In terms of Section 134(5) of the Companies Act, 2013, your directors, to the best of their knowledge and belief and according to the information and explanation obtained by them, state that:

(i) in the preparation of annual accounts for the financial year ended March 31 , 2023, the applicable accounting standards have been followed and there are no material departures;

(ii) they have selected such accounting policies and applied them consistently and made judgments and estimates that are reasonable and prudent so as to give a true and fair view of the state of affairs of the Company at the end of the financial year and of the profit and loss of the Company for that period;

(iii) they have taken proper and sufficient care for the maintenance of adequate accounting records in accordance with the provisions of the Companies Act, 2013 for safeguarding the assets of the Company and for preventing and detecting fraud and other irregularities;

Civ) they have prepared the annual accounts on a going concern basis;

(v) they have laid down internal financial controls to be followed by the Company and that such internal financial controls are adequate and were operating effectively; and

Cvi) they have devised proper systems to ensure compliance with the provisions of all applicable laws and that such systems were adequate and operating effectively.

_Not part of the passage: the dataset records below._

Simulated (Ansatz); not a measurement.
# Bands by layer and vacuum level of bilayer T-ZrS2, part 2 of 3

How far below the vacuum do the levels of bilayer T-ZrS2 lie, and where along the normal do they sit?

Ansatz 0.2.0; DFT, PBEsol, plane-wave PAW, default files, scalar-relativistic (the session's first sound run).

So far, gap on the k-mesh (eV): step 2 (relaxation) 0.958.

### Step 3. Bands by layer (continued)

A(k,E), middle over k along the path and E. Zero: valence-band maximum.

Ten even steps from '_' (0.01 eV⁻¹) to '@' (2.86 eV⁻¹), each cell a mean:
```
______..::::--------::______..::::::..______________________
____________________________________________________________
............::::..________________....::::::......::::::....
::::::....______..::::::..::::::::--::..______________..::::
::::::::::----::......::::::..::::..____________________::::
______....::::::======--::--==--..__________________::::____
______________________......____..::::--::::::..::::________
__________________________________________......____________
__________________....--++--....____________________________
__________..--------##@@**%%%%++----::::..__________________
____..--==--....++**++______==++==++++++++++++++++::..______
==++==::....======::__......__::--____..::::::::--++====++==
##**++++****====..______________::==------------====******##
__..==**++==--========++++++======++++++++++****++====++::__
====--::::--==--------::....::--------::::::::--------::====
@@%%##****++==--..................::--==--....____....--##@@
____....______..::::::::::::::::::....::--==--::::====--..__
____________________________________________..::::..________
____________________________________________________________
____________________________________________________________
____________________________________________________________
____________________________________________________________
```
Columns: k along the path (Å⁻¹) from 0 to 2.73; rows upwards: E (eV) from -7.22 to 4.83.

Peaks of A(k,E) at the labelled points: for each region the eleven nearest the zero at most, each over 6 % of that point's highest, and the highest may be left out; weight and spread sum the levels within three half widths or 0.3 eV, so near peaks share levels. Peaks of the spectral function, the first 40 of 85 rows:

Based on the framework of internal financial controls and compliance systems established and maintained by the Company, the work performed by the internal, statutory and secretarial auditors, including the audit of internal financial controls over financial reporting by the statutory auditors and the reviews performed by the Board and Audit Committee, the Companys internal financial controls were adequate and effective during the year under review.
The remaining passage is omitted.